I tried attaching my 6 volts to the inductor for that reason to test, and it got dangerously hot.

Can I use a BJT instead of the op amp?

#### Wendy

Joined Mar 24, 2008
21,929
Yes, a high impedance BJT circuit would work, but not as well. And the switch I showed would get rid of your heat issue, the cap stores a charge, then rings when the switch is toggled.

#### count_volta

Joined Feb 4, 2009
435
OK I will try. I have an op amp chip.

Sighs. Goes back to Microelectronic circuits by Sedra Smith to the section on op amps.

Thank You.

#### Wendy

Joined Mar 24, 2008
21,929
Any op amp will work (though I expect to hear from some of our other members on this), even a 741.

#### Ratch

Joined Mar 20, 2007
1,070
count_volta,

So a resistor of 40 ohms would be overdamped? Or maybe the internal resistance of the wire and inductor and capacitor?
I plotted your circuit, and it shows no oscillation at 40 ohms and a complete energy discharge in 0.1 sec. A resistance of 0.1 ohms shows a oscillation of about 7 cycles starting with a 7 amp current and an exponential dampening down to zero energy in about 0.01 sec.

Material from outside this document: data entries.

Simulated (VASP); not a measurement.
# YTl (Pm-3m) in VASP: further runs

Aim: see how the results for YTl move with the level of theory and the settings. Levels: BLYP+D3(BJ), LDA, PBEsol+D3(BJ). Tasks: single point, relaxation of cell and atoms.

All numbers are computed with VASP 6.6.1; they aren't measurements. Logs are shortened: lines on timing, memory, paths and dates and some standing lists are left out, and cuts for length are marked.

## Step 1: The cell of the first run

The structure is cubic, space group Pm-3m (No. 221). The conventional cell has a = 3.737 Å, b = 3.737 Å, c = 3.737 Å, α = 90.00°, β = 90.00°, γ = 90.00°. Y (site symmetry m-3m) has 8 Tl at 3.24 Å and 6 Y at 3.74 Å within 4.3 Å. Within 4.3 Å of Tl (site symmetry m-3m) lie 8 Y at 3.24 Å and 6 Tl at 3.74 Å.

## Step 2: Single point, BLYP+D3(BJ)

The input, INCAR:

Your resonant frequency is 734 Hz and its period is .00136 sec.

Ratch

#### count_volta

Joined Feb 4, 2009
435
What value of inductor and capacitor would you recommend? As I said I bought a 100μH for \$1.30 from Radio Shack. They don't have anything larger.

I have various capacitors of different values. The tiny inductor is probably making the signal last microseconds.

#### Wendy

Joined Mar 24, 2008
21,929
Series LC generally don't oscillate, which is why I went with the tank circuit.

You will find the size of the inductor won't make much difference. The Q of the circuit is what is important, and resistance is the major facter reducing the Q. Basically this is what I've been trying to explain.

#### count_volta

Joined Feb 4, 2009
435
Q is the quality factor? We learned about that when we went over filters. And why wouldn't series LC oscillate? I don't understand the physical reason for this. The inductor recharges the capacitor, which recharges the inductor and so on until resistance causes it to stop.

#### hobbyist

Joined Aug 10, 2008
887
Q is the quality factor? We learned about that when we went over filters. And why wouldn't series LC oscillate? I don't understand the physical reason for this. The inductor recharges the capacitor, which recharges the inductor and so on until resistance causes it to stop.
In theory yes, but when you use real world components. things could change dramatically, it is the inherent component tolerances and other factors that need to be studied, and compensated for, so as to make a working circuit.

You are on the right track for learning,
by doing hands on experiments, you can seperate the theory from the practical, and learn the ins and outs of components such as there behavior under certain conditions, then using the knowledge gained from learning the theories, you can design into these circuits ways of compensating for the inherent shortcomings of these components.

#### count_volta

Joined Feb 4, 2009
435
Ok cool. So what real life phenomenon prevents series LC circuits from oscillating?

Lets think about what series means. In series resistances add. In series the current is the same in all elements.

So is it because the resistance of the inductor and capacitor add in series, the damping is still too large and hence the oscillations don't last long?

#### Ratch

Joined Mar 20, 2007
1,070
count_volta,

Ok cool. So what real life phenomenon prevents series LC circuits from oscillating?
Loss of energy

Lets think about what series means. In series resistances add. In series the current is the same in all elements.
Yes, let's think about it. At the resonant frequency, the capacitive and inductive reactance is 0.46 ohms. The resistor is 40 ohms for a Q of around 1/100. Which component is going to hog the most energy and never return it to the system? At a resistance of 0.1 ohms, we have a Q of about 4.6. The circuit oscillates, but at a peak voltage of 6 volts, the resistor is dissipating energy at a rate of E^2/R or 36/0.1 or 360 watts while at this voltage. How long do you think the system energy is going to last at that rate? My plot shows about 7 cycles.

So is it because the resistance of the inductor and capacitor add in series, the damping is still too large and hence the oscillations don't last long?
Resistance is the enemy of oscillation because it dissipates energy instead of storing it. Free oscillation depends of reducing all energy loss. If lost, it must be replace by a active element (OP amp, transistor, etc). Oscillation is the cyclic transfer of energy with a minimum of loss. Energy is the key to understanding oscillation.